The first movement of Elena’s new concerto is called Childhood, and its light and energetic music recalls Sara’s earliest years in South East Poland. Her father was a doctor who filled her childhood with love and education; they were surrounded by community. But Sara would soon experience an unimaginable tragedy: the Nazi invasion that would take the lives of her Jewish family.
Rooted in Childhood is a single, insistent note that represents the “stable character, very solid, dependable” young Sara. Towards the end of
the movement, darker chords cut through the innocence – a subtle premonition of the wartime events to come, which are depicted in Danger.
“I did not want to have the word ‘war’ in there,” Elena says of the second movement, noting that Holocaust survivors often avoid speaking about their experiences. Instead, the title Danger represents what Sara was feeling, and “what is coming towards her – it’s like this wall of sound”. It boasts a military feel with dissonant themes set against rhythmic percussion.

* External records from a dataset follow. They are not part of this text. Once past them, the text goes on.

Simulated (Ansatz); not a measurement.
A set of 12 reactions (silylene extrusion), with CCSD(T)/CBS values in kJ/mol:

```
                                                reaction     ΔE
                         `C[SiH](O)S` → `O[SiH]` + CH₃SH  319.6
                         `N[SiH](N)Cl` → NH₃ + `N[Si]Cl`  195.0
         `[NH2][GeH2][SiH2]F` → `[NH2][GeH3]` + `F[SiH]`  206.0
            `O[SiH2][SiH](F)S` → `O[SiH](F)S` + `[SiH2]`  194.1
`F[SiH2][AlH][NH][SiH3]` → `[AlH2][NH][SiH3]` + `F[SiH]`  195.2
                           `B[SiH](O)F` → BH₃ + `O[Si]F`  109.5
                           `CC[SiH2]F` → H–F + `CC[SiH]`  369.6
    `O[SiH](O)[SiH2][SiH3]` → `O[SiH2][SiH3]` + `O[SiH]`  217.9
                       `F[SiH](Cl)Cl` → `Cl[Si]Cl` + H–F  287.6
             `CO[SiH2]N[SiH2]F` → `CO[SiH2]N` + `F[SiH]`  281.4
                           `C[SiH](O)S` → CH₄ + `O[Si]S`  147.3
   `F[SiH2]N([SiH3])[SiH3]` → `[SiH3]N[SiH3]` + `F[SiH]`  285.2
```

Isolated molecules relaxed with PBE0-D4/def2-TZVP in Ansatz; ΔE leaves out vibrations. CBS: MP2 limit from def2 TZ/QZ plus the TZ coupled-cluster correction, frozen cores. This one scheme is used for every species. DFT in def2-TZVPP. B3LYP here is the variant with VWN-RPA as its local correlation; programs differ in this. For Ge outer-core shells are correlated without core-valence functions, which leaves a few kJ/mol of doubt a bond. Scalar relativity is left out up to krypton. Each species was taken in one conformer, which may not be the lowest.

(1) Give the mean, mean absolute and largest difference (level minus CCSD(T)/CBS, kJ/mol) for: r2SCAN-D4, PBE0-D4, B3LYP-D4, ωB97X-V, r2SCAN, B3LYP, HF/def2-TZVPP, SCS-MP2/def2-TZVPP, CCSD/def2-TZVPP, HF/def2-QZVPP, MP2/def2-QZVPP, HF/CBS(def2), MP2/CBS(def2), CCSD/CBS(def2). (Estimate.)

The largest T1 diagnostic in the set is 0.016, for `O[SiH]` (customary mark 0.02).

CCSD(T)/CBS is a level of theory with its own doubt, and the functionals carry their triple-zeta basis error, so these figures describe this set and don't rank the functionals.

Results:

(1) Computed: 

“That's the most important part of what happened in her life,” Elena says. “Nothing was the same after that. If you lose your whole family, and you are in danger yourself and you'd survived horrible things, you could never stay the same person.”
The teenaged Sara fled the massacre in disguise. Elena uses her third movement Hope to signal this escape from the Nazis, as well as the following years in which Sara, her husband, and their son Bob travelled by boat to Australia.